The ECRL that connects major cities along east coast with the more developed west coast will boost the trade, logistics, import & export, tourism and other industries in the local market. It’s said that Malaysia is planning to make the ECRL part of the Trans-Asian Railway and link it with the railways in Thailand, building a super-transport line from China’s Southwest to Malaysia.

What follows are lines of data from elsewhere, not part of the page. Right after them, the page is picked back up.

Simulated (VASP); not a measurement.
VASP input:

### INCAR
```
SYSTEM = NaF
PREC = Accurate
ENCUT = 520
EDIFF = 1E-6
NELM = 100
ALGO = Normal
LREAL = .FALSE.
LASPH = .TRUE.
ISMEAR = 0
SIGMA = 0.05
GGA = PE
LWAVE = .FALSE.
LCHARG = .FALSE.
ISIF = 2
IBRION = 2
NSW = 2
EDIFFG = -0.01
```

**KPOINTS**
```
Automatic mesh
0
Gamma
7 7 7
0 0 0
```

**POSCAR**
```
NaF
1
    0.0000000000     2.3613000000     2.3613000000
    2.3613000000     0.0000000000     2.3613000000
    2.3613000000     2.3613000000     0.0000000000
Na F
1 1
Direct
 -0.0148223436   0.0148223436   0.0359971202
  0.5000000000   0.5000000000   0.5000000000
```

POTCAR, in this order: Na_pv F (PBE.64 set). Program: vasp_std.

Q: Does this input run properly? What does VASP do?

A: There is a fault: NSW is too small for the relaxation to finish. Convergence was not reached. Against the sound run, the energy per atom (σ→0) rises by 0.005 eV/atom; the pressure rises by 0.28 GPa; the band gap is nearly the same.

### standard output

In fact, Mahathir took his predecessor Najib Razak to task over the issue, accusing the scandal-ridden politician of “selling off” the country in exchange for Beijing’s help in settling debts linked to troubled state fund 1MDB. Many see Dr Mahathir as attempting to increase Malaysia’s bargaining power in the negotiation for compensation for the cancelled projects. On social media, there are also suggestions that Dr Mahathir is targeting his predecessor as most China-linked projects were launched during Najib’s rule.

Tun Mahathir visited Alibaba in China
Tun Mahathir visited Alibaba in China

Malaysia has destroyed good tier with China

Tan Yew Sing, president of the Malaysia-China Chamber of Commerce, offered an optimistic assessment about Beijing and Kuala Lumpur ultimately reaching an agreement. “In Malaysia, the majority of people are very confident that an amicable solution will arrive,” said Tan, who is part of a business group accompanying Mahathir on the trip.”

In an interview with Chinese state-controlled news agency Xinhua on Thursday, Mahathir said he was still open to working with China, as long as it benefited Malaysia’s economy. Foreign investment that brought in capital, technology and factories to produce goods for either domestic use or export, is welcomed, he told Xinhua.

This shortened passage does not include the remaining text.